Crimson Struggles to Evolve in 2011

Collegiate soccer is a game that would have made Charles Darwin and Gregor Mendel share a knowing smile. The nature of athletic recruiting for college soccer means that teams, players, coaches and game-time strategies must constantly evolve and grow in order to remain competitive.

But this is a competition that the Harvard men’s soccer team has been losing for some time now.

When I took up the Harvard men’s soccer beat, I thought I knew what to expect. I was very cognizant of the fact that this year’s squad—much like the one from last year—was a team under construction, and that this was probably not the team that would allow me to relive the heydays of 2009, my freshman fall, when Andre Akpan and the class of 2009 took the Crimson faithful to the promised land of Ivy League glory.

Any team that loses unique talents such as Mike Fucito ’08, midfielder for the Seattle Sounders, and Akpan '09, forward for the Colorado Rapids, in consecutive years is bound to struggle as it rebuilds.

Instead my expectations were tempered. My hope was that I would somehow witness and chronicle the rebirth of a once dominant and nationally-ranked soccer program, as new talent would replace the old and the team and program would move into contention.


But what I have instead witnessed is not growth, but a failure to evolve with the change in times.

So far in this year’s campaign, the squad hasn’t found much luck on the soccer pitch.

Harvard has only two wins out of 15 games, with its last victory coming in mid-September against a weak UMass squad. Furthermore, the opposition has outscored the Crimson, 22-11.

At this point last year, the Crimson was sitting in the middle of the Ivy League table in fourth place, having captured five points in league play and conceding 15 goals in 15 games. Today, Harvard has actually lost fewer games than at this point in 2010, but the team is drawing matches that it should be winning and conceding almost 50 percent more goals.

Quite simply, these are not statistics worthy of a program that is aspiring to taste Ivy and national glory once again.

While much has already been made of the failings of Harvard’s front line and its inability to find the back of the net, last season and earlier this year, it has been the Crimson backline that has failed the team and its fans this season.

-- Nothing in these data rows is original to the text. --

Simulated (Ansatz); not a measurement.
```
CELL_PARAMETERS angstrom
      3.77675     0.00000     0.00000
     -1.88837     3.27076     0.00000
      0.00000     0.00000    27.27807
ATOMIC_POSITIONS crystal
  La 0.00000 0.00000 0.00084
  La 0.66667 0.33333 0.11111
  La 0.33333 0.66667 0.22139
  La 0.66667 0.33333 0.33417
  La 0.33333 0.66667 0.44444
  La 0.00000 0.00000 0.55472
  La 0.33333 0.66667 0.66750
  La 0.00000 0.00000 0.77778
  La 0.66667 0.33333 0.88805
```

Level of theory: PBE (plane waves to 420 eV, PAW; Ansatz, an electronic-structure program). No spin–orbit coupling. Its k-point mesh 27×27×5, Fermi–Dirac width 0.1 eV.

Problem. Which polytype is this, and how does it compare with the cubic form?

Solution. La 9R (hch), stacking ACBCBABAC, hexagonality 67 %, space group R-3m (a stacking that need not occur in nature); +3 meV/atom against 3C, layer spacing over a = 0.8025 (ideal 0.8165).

That the Harvard backline surrendered three preventable goals last game against Colgate is an example of the problems that the team has faced. But the problem at hand extends far beyond just one game.

Against Rhode Island, the Crimson defense inexplicably left a man unmarked in the box during a set piece. Working off a long throw-in, a Rams forward was able to fire a header on goal that just arched over a sprawling junior goalkeeper Brett Conrad, costing Harvard the game, 2-1. At Vermont, in a very similar set-up, the Harvard backline left one attacker unmanned in the box, who summarily leapt to head the ball past senior goalkeeper Austin Harms for the 1-0 victory. And at Boston College, the defense would concede two goals and 15 shots in a game that ended 2-0, but could have easily ended as 5-0 loss for the Crimson.

This season, Cornell currently leads the pack with a 3-0-2 record in Ancient Eight play and 8-1-5 overall. At this point last year, the Big Red was winless in Ivy play and not even close to finishing its season above .500.

But what differentiates Cornell’s squad this year from last year is its new found strength on defense. As the season currently stands, Cornell have given up just three goals in Ivy play and nine goals for the season, as opposed the Crimson’s nine goals allowed in Ivy play and 22 overall.

Though a little more verve may have returned to Harvard’s front line given its three-goal performance against Colgate in last Tuesday’s come-from-behind tie, the Crimson will remain seriously vulnerable and weak even if it holds the lead with the defense as it is.

As another promising fall fades away into a fruitless and cold winter, the Crimson are once again faced with fact that it must evolve and grow in terms of its personnel, game play and coaching, or it continue to fall behind its Ivy rivals.

Harvard cannot persist with this system of stagnation.